American Medals; Sport-wide Doping

from Aspirations of a BA Steeplechaser

I didn’t watch much of the Olympics.  A big part of my inattention was I was sulking as a result of my poor Olympic Trials performance.  At the same time, I am having a really hard time watching track and field when doping is widespread and our governing bodies seem more interested in big stars and world records than holding cheaters accountable.  For example, the International Olympic Committee was given information about state sponsored doping in Russia in 2013.  The IOC decided to ignore that information, let a super corrupt Olympic Games occur in Sochi in 2014, and only dealt with that information in the past few months when it was forced by wider media attention.  Even when a training group is caught red-handed with banned substances, it’s athletes and coaches don’t seem to held accountable.

Even with my disillusionment, it was great seeing Americans kick so much butt in the distance events during these Olympics.  We had seven athletes medal in events ranging from the 800 to the marathon.  And it wasn’t just these superstars.  Many American made the finals and placed well.  This is usually unthinkable with Kenyans and Ethiopians historically winning most, if not all, the distance event medals.  So why where Americans able to place so well this year?  Is it because our training getting better?  Or do we just have an incredible group of athletes?  Or are we better at cheating?

Runners World argues that Americans did so well because of our environment .  According to Erin Strout, we won medals because as a group, USA track and field has: 1) figured out how to use altitude training; 2) changed the timing of our USA championships; and 3) better planning for logistical challenges.  This analysis is much too simplistic.

Yes, we have some logistics figured out, but I think a lot of credit goes to specific coaches (Schumacher and Wetmore, for example), an incredibly talented group of American athletes, and, in some cases, better doping methods.
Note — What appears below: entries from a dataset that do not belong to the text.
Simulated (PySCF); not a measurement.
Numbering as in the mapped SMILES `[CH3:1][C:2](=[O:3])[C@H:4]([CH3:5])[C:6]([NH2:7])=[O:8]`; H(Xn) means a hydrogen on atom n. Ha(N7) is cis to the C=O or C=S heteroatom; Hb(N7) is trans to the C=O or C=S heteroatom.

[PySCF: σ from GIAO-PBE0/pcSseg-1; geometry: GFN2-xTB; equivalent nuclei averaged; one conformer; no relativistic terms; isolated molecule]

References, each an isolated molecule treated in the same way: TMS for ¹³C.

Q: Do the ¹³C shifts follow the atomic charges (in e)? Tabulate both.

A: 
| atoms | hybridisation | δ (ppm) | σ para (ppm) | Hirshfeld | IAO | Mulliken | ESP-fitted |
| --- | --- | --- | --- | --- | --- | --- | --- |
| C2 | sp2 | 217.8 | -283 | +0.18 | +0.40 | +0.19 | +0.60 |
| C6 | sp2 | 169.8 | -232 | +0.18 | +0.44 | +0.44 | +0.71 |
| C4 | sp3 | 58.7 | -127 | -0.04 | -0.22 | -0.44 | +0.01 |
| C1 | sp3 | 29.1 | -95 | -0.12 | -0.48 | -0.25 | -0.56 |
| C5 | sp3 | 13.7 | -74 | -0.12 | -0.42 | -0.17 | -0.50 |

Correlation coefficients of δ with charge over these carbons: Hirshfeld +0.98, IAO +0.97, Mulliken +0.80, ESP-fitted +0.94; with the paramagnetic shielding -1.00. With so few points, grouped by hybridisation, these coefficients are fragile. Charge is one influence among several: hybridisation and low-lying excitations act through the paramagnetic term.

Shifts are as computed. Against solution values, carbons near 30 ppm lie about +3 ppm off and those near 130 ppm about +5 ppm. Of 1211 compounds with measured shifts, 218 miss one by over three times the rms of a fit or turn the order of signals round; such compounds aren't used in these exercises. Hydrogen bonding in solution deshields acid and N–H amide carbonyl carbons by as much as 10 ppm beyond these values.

On the other hand, I think almost all of our USA podium runners are clean, so I can truly celebrate their accomplishments.  Their success is even more incredible when they are certainly competing against some dirty runners.  Further, I think some of our clean runners will move up in placing when cheaters are discovered in the future (Molly Huddle and Jenny Simpson come to mind as athletes who will likely benefit from future doping discoveries).  I am grateful the three women in the steeplechase all seem to be extremely talented, clean athletes.  Nothing would be harder than watching an event when there is good evidence to think the athlete that beat you out is cheating.

Unfortunately, I think we did have quite a few distance athletes representing the United States who are cheating.  No, they may not have been caught, but Lance Armstrong’s cheating went undetected for years, even with frequent testing. And cheating has become even more difficult to detect as technology evolves.  Kenyan’s track manager asked for only for 12 hours notice for his athletes before testing, when he thought he had the opportunity to bribe a testing official at the Olympic games.

I am grateful to the many athletes who put their careers at risk to call out cheating, especially the Stepanovas, who had to flee Russia after exposing the state-wide doping.   The path to a doping-free sport is unclear to me, but athletes and coaches and a vital first step to put pressure on our governing bodies to enforce clean sport to the extent possible.